It’s nearly twenty months since that fateful, rain-sodden gloomy December day when Boothferry Park was ‘packed’ to the rafters for one final time, the scene of so many memories that are permanently etched on the mind of thousands upon thousands of football fans up and down the country.
The day in question, 14th December 2002, was supposed to be a glorious ending to 54 years of professional football being played on it’s lush, Centre Court-esque turf. It turned out, however, to be everything but that.
In fact, it turned out to what we had, at that time, become accustomed to – a dull, below par performance full of agonising missed chances, during which we conceded a ‘sucker punch’ goal against a crap team of pseudo-Geordies, witnessed by an extremely subdued crowd.
The final whistle was blown, thousands of the Tigers faithful slowly bumbled their way onto the squelchy, rain-sodden turf, including myself. It was in fact the first and only time I had ever set foot on the pitch, despite having supported my beloved team since my first visit as a starry-eyed five year old in 1981.
In the many years since, the place had hardly changed, but for the shameful replacement of the stadium’s quaintest stand with a pissy-coloured supermarket abutted with several moss-strewn concrete steps.
The place was decrepit, ugly, and hardly befitted a football club with such a numerous and enthusiastic following. It was time to move on.

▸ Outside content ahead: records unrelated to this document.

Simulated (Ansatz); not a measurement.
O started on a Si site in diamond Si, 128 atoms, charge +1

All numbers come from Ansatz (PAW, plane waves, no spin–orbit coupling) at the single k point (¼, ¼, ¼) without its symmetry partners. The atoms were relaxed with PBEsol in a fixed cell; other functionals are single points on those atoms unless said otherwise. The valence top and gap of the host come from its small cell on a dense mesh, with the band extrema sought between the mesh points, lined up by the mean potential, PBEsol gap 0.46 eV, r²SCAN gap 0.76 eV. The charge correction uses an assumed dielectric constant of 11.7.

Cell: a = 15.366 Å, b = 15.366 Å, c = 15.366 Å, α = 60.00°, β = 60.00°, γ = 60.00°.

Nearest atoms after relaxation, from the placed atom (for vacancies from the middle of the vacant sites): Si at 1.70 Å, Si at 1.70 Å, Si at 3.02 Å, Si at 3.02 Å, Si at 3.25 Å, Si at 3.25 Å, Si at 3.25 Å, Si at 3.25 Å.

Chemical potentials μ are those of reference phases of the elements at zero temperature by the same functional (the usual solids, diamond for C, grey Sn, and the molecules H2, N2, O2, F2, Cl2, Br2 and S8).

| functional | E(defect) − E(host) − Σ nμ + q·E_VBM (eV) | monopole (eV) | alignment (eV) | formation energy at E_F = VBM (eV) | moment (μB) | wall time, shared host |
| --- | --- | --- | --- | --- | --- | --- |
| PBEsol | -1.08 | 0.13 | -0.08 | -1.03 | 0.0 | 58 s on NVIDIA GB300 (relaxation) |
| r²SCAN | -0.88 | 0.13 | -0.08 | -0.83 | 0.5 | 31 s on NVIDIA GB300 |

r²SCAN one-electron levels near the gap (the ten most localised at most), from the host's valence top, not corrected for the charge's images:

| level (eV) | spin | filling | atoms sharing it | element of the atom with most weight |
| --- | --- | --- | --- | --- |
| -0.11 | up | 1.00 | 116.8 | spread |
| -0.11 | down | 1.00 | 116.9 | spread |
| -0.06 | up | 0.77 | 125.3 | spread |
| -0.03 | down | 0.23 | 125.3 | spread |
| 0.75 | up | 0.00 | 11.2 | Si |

And move on we did. Only four days later, we played our first game at our glorious new home, one that even the most optimistic of our fans feared would never happen. It was the dawning of an exciting new era, even though there were a curiously high number of people opposed to the idea, especially those who experienced the ‘golden generation’ of the late 1950s and 60s. Their memories of Boothferry Park were mainly happy ones.
Many younger folk like myself, however, don’t quite share that feeling. Yes, I’ve seen some great times there, for instance our two promotions during the mid-80s, our memorable FA Cup clash against the then-mighty Liverpool not long after, the Great Escape and not least the many sublime performances from the likes of Norman, Jobson, Payton and Windass. Ask me to reminisce of Boothferry Park though, and I think of the many sad times.
I think of that hideous supermarket. I think of half the ground (including Kempton at one point) being closed off in a state of disrepair. I think of our freefall from Division 2 (old) to the ‘dungeon’. I think of Terry Dolan and Jeff Lee shouting at Rob Dewhurst to hoof the ball towards the corner flag. I think of Bastard City fans in the South Stand. I think “Fish Out”. I think of Mark Hateley and his sidekicks skullfucking the clubs’ finances. I think of David Lloyd’s henchmen clamping heavy-duty padlocks on the club gates. I think of that last, dreadful, 1-0 defeat to Darlington.
As mentioned earlier, nearly two years have passed since we were all penned in there for one final time. We have since moved onwards and undoubtedly upwards. I still, however, keep being reminded of our dismal past each time I drive past Fer Ark on my way to the Circle and often wonder to myself why it’s still there. I look at it and my heart sinks, even though I feel I should be experiencing a warm glow and reliving memories of the better times. It doesn’t quite work like that for me though. I’d rather that somebody pulled the place down tomorrow, although it seems we’ll be waiting a long time before that actually happens.
Boothferry Park? You can keep it. I know where I’d rather be.